Uses and abuses of decoherence
Featuring Saturn’s moon Hyperion, particles of cosmic dust and (once again) Schrödinger's cat
Let me begin by re-stating the two rules that lay down how quantum mechanics works.
As you may remember from earlier posts, quantum mechanics provides us with a box of mathematical tools. These tools — state vectors, wave functions, density operators — serve to assign probabilities to possible measurement outcomes on the basis of actual measurement outcomes. So suppose that we want to calculate the probability of a particular outcome of a measurement M₂, given the actual outcome of an earlier measurement M₁. To do so, we must choose a sequence of measurements which may be made in the meantime, and we must apply either of the following rules, whichever is appropriate.
[Rule 1] If the intermediate measurements are made (or if it is possible to find out what their outcomes would have been if they had been made), we must square the magnitudes of the amplitudes associated with all possible sequences of intermediate outcomes and add the results.
[Rule 2] If the intermediate measurements are not made (and if it is not possible to find out what their outcomes would have been if they had been made), we must add the amplitudes associated with all possible sequences of intermediate outcomes and square the magnitude of the result.
In the context of the two-slit experiment with electrons (discussed here), M₁ indicates that an electron has been launched at G, and M₂ indicates the electron’s detection at D. Between G and D there is plate with two slits, and the only intermediate measurement considered indicates the slit through which the electron went. Thus there are two alternatives to which a complex number called “amplitude” has to be assigned, and these amplitudes were calculated in the aforementioned post.

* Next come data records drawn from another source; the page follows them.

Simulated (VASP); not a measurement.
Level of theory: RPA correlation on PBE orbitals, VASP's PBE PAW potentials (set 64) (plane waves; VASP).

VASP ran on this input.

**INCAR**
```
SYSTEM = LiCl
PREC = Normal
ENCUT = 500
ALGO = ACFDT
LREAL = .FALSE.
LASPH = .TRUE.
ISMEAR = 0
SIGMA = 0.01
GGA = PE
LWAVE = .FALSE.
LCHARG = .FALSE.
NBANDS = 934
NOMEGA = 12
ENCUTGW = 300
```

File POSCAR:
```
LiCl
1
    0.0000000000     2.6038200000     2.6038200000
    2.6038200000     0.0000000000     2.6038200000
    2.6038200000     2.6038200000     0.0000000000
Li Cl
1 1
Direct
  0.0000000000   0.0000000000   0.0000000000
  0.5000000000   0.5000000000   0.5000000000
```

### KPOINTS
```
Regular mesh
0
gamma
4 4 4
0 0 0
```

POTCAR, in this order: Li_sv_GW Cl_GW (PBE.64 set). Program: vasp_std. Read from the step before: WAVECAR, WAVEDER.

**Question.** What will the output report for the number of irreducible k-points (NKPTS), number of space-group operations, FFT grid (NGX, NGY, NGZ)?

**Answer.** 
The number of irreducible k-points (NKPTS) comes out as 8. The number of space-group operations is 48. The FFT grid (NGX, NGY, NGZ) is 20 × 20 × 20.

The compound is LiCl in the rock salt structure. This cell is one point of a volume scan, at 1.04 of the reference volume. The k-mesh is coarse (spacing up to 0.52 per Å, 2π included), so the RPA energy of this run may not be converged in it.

Observe that Rule 1 applies not only if the intermediate measurements are made but also if it is possible to find out — by other measurements — what their outcomes would have been if they had been made.
In the early days of the theory, it was thought necessary for the proper study of quantum physical systems that they be sufficiently shielded from external influences. Measurement accordingly was thought to involve two interacting systems, a quantum system and the measurement apparatus. But shielding quantum systems from external influences is possible only for truly microscopic systems, up to and including relatively large molecules.1 When one is dealing with larger systems, their unavoidable interactions with the rest of the world (called “environment”) must be taken into account. Even a cosmic dust particle in intergalactic space reflects some of the electromagnetic radiation left over from the big bang, and the reflected radiation carries information about the particle’s whereabouts. By saying that the reflected radiation “carries” information, I mean that it can in principle be used for an indirect measurement of the particle’s position. This makes it possible to find out what the outcome of a direct measurement would have been if it had been made.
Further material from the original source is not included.